The vegetation of the upper Congo is also remarkable for the quantities of fibres it produces for the manufacture of paper, rope, basket-work, fine and coarse matting and grass cloths.
In this region, among the many minor items available which commercial intercourse would teach the natives to employ profitably, are monkey, goat, antelope, buffalo, lion, and leopard skins; the gorgeous feathers of the tropic birds, hippopotamus teeth, beeswax, frankincense, myrrh, tortoise-shell, cannabis sativa, and lastly, ivory, which to-day is considered the most valuable product. “It may be presumed,” says Stanley, “that there are about 200,000 elephants in about 15,000 herds in the Congo basin, each carrying, let us say, on an average fifty pounds weight of ivory in his head, which would represent, when collected and sold in Europe, £5,000,000.
“For climate,” says Stanley, “the Mississippi Valley is superior; but a large portion of the Congo basin, at present inaccessible to the immigrant, is blessed with a temperature under which Europeans may thrive and multiply. There is no portion of it where the European trader may not fix his residence for years, and develop commerce to his profit with as little risk as is incurred in India.”

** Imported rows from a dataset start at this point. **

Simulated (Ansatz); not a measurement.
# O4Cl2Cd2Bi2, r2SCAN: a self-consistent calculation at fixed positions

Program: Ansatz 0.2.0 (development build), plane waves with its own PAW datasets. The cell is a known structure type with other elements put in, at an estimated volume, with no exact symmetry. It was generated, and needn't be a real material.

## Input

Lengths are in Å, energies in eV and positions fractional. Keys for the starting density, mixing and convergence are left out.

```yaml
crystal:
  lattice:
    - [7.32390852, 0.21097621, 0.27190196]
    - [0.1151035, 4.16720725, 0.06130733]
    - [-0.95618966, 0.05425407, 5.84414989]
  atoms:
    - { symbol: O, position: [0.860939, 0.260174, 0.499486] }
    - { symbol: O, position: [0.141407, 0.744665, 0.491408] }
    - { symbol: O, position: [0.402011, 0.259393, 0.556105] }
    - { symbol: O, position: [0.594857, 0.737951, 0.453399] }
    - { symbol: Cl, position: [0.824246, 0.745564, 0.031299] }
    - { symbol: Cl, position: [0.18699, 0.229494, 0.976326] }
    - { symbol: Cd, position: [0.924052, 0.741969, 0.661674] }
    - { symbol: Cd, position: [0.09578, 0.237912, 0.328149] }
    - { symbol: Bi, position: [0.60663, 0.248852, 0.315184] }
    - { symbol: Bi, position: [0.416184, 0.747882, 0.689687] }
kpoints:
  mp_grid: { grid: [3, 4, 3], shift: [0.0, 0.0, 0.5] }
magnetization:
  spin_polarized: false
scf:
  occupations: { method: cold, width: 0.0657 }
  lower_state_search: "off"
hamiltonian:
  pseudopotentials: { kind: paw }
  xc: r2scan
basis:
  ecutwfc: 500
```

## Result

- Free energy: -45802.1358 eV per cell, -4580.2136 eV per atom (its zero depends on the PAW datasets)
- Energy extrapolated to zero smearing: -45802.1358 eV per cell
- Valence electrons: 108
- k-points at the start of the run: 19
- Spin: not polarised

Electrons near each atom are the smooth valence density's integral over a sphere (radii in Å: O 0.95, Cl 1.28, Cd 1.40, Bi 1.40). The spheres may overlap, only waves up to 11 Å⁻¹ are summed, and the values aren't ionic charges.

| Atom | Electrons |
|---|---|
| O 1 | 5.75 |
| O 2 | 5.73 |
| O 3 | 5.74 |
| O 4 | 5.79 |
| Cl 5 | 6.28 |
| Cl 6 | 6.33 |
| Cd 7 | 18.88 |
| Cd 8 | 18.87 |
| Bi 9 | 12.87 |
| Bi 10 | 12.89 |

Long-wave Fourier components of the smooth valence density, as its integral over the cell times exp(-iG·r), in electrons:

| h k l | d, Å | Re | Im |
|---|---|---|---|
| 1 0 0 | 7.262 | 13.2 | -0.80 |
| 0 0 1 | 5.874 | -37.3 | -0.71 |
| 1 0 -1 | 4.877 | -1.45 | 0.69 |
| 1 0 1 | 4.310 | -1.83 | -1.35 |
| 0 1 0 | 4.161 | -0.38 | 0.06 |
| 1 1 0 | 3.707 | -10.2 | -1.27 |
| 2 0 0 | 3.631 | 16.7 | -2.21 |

Thus we find Stanley has succeeded in solving the Congo problem. While other travellers have only speculated on the probable identity of the Lualala with the Congo, he has put the matter beyond a possible doubt. To his deeds of discovery on the Nyanza and Tanganyika, which have already been recounted, Stanley has, by his second tour of the Congo, added a fresh and incomparable triumph which will forever link his name with the history of the continent that his irresistible zeal has done so much to open up to civilization. His explorations will also have most important commercial and, it may be, political, results.